San Diego Gas & Electric is making a last stand for a plan to recover uninsured costs for the 2007 wildfires from utility customers, appealing to individual state utilities commissioners in several face-to-face meetings this month.
What would utility investors pay?
Two competing draft decisions would either reject outright SDG&E’s proposal for streamlining cost recovery for recent and future fires or prohibit the utility from including costs, including legal expenses, from the 2007 fires.
Instead, the authors suggest, SDG&E should request approval to bill customers using long- standing procedures for major events seen as beyond the control of utility management.

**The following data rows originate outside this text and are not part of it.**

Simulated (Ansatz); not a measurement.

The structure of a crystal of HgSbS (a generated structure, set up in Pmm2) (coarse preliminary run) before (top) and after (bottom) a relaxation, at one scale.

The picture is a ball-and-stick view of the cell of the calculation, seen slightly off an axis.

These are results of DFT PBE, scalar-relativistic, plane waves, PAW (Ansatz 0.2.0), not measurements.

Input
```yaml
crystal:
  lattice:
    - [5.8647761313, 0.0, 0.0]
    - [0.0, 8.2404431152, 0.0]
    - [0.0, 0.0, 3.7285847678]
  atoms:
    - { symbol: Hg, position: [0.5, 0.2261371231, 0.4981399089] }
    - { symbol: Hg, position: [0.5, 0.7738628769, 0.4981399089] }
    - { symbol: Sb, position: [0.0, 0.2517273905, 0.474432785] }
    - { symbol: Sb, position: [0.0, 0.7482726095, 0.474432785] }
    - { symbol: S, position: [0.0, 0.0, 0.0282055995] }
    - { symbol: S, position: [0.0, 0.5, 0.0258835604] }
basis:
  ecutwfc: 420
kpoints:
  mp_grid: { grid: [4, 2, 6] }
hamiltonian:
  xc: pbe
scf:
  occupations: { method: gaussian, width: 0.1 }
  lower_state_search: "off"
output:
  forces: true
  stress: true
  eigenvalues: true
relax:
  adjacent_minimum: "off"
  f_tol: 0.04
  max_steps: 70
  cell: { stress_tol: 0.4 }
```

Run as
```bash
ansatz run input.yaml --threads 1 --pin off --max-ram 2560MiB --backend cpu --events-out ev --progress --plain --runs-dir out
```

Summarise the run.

SDG&E is asserting that either draft decision, without amendments, would deprive the utility of a fair opportunity to recover costs for conducting business in a fire-prone region, as guaranteed under California law.
A vote by the California Public Utilities Commission is scheduled for Thursday but may be delayed. The vote could help determine who ultimately is responsible — utility customers or shareholders — for 2007 wildfire costs currently estimated at $369 million, with roughly 1,750 court claims against the utility still unresolved.
Consumer advocates are concerned that the utility’s request would undermine the vetting process that shields customers from unreasonable costs.
Timothy Simon, the commissioner overseeing the proceeding, sought to allay those concerns during a wide-ranging discussion Monday in San Francisco involving the commission’s five members, SDG&E representatives and critics of the utility’s plan.
“I think that the notion that there is no review … or that it is some type of blank check is clearly unwarranted,” said Simon, who indicated revisions to his draft decision were likely before a full commission vote.
Triggered in large part by San Diego Gas & Electric power lines, three wildfires in October 2007 destroyed more than 1,300 homes and killed two people. The final bill is coming due five years after SDG&E exhausted $1.9 billion in insurance and counterclaims against contractors and a cable company linked to the fires’ ignition.
SDG&E has pressed its cases with individual members of the San Francisco-based commission. Many critics of the SDG&E proposal have taken advantage of their own right to equal time with commissioners, who are appointed by the current and previous state governor.
Commissioner Simon has embraced in principle SDG&E’s proposal for utility customers to pick up 90 percent of uninsured fire costs and legal expenses through the creation of a wildfire expense balancing account. Utility investors would pay the first $10 million and 10 percent thereafter.
But the standard would not apply to the 2007 fires, and utility customers could not be charged without a court or commission finding that the utility was not at fault, under Simon’s draft decision. SDG&E has provided its own edition of a draft ruling to commissioners for guidance.
Two of California’s four investor-owned utilities — SDG&E and Southern California Gas, both subsidiaries of Sempra Energy — are parties to the application. Southern California Edison and Pacific Gas and Electric dropped out of the proceeding.
Administrative Law Judge Maribeth Bushey has recommended rejecting the SDG&E plan outright, arguing that it would thrust unlimited liability for damages onto utility customers while undermining incentives to reduce wildfire risks.
Two state investigations found that SDG&E lines, and to a lesser degree Cox Communications equipment, caused the 2007 fires, which spread quickly under dry conditions and gusting Santa Ana winds. Cox has since paid SDG&E $444 million under a settlement agreement.
San Diego Gas & Electric denies it was ever at fault, but it apologized previously for obstructing investigators looking into the root causes. In 2009, SDG&E agreed to pay $14.4 million to the state’s general fund to settle accusations that shoddy maintenance led to the blazes.